June 6, 2008 | By Kurt Opsahl

McCain Adopts Bush Administration's Flawed Legal Analysis of Warrantless Wiretaps

ABC News reported today a new statement from McCain campaign spokesperson Tucker Bounds on the Senator's views on the executive power to conduct warrantless wiretaps in defiance of the restrictions of the Foreign Intelligence Surveillance Act (FISA):

John McCain continues to believe, as he always has, that every President has the obligation to obey and enforce laws passed by Congress and signed by the President. His position has not changed. This is precisely why he believes that existing FISA laws need to be modernized to provide in statute clear guidance for future actions that may need to be taken, therefore making it less likely that any President would need to rely solely on constitutional authority to protect this country.

A number of courts, including the Foreign Intelligence Surveillance Court of Review, have recognized the President’s constitutional authority to conduct warrant-less surveillance for foreign intelligence purposes, that is, foreign-based communications and phone calls. The courts’ findings supported the Bush Administration’s efforts in the wake of September 11, 2001, and the McCain campaign has made statements referencing these findings.

The decision that McCain references is In re Sealed Case No. 02-001, 310 F.3d 717 (FIS Ct. Rev. 2002), which is the cornerstone of the Bush Administration's legal argument for its warrantless surveillance program. However, as numerous legal experts have explained:

The FISA Court of Review, however, did not hold that FISA was unconstitutional, nor has any other court suggested that FISA’s modest regulations constitute an impermissible encroachment on presidential authority. The FISA Court of Review relied upon United States v. Truong Dihn Hung, 629 F.2d 908 (4th Cir. 1980)—but that court did not suggest that the President’s powers were beyond congressional control. To the contrary, the Truong court indicated that FISA’s restrictions were constitutional.

The experts, who include Walter Dellinger (former Assistant Attorney General, Office of Legal Counsel, and former Acting Solicitor General of the United States), Prof. Kathleen M. Sullivan (former Dean of Stanford Law School), William S. Sessions (former Director of the FBI), Philip B. Heymann (former Deputy Attorney General), Prof. Richard Epstein (Chicago Law School) and Laurence Tribe (Harvard Law School) , concluded that the Bush Administration's argument (upon which McCain now relies) "fails to offer a plausible legal defense of the NSA domestic spying program."

Indeed, Jack Goldsmith, former head of the Department of Justice's Office of Legal Counsel, testified that when he took charge of the OLC and first saw the legal analysis of the warrantless surveillance, he "could not find the legal support for" aspects of the program, describing the justifications as "a legal mess ... it was the biggest mess I encountered there."

According to a report in the New York Times, Deputy Attorney General James B. Comey in 2004 stated "that 'no lawyer' would endorse [John] Yoo's justification for the N.S.A. program." When Cheney's Chief of Staff and Legal Counsel David] Addington "demurred, saying he was a lawyer and found it convincing. Mr. Comey shot back: 'No good lawyer,' according to someone present."

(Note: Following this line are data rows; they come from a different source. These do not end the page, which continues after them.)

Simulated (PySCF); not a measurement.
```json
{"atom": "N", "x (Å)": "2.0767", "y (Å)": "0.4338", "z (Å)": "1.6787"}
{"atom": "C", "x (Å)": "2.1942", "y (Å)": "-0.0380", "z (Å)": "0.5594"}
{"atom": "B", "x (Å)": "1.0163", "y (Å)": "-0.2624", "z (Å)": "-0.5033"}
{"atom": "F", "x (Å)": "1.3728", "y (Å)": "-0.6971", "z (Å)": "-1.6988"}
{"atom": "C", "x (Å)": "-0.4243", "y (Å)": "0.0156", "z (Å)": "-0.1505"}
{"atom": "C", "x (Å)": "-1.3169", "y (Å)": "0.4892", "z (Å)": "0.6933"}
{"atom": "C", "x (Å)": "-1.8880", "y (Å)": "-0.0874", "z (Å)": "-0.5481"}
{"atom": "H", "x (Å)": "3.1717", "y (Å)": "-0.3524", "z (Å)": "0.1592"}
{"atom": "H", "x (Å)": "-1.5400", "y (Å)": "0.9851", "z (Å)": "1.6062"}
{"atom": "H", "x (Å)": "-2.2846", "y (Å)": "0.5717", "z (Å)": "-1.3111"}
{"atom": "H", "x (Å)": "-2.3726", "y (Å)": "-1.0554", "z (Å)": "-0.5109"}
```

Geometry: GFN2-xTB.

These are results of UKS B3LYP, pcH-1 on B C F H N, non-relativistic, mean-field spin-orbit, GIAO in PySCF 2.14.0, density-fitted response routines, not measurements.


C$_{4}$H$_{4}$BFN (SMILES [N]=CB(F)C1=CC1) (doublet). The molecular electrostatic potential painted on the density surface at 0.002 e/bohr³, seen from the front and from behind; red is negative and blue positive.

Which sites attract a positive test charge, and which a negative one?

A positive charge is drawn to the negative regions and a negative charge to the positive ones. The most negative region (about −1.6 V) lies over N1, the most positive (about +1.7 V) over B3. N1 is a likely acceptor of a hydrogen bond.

No good lawyer would endorse the Bush Administration's legal theories claiming the right to defy FISA based upon In re Sealed Case No. 02-001. Senator McCain was right when he said "presidents have the obligation to obey and enforce laws that are passed by Congress and signed into law by the president, no matter what the situation is." Likewise, presidents have the obligation to use sensible legal analysis, and not rely upon dubious theories promoted by executive power extremists like John Yoo.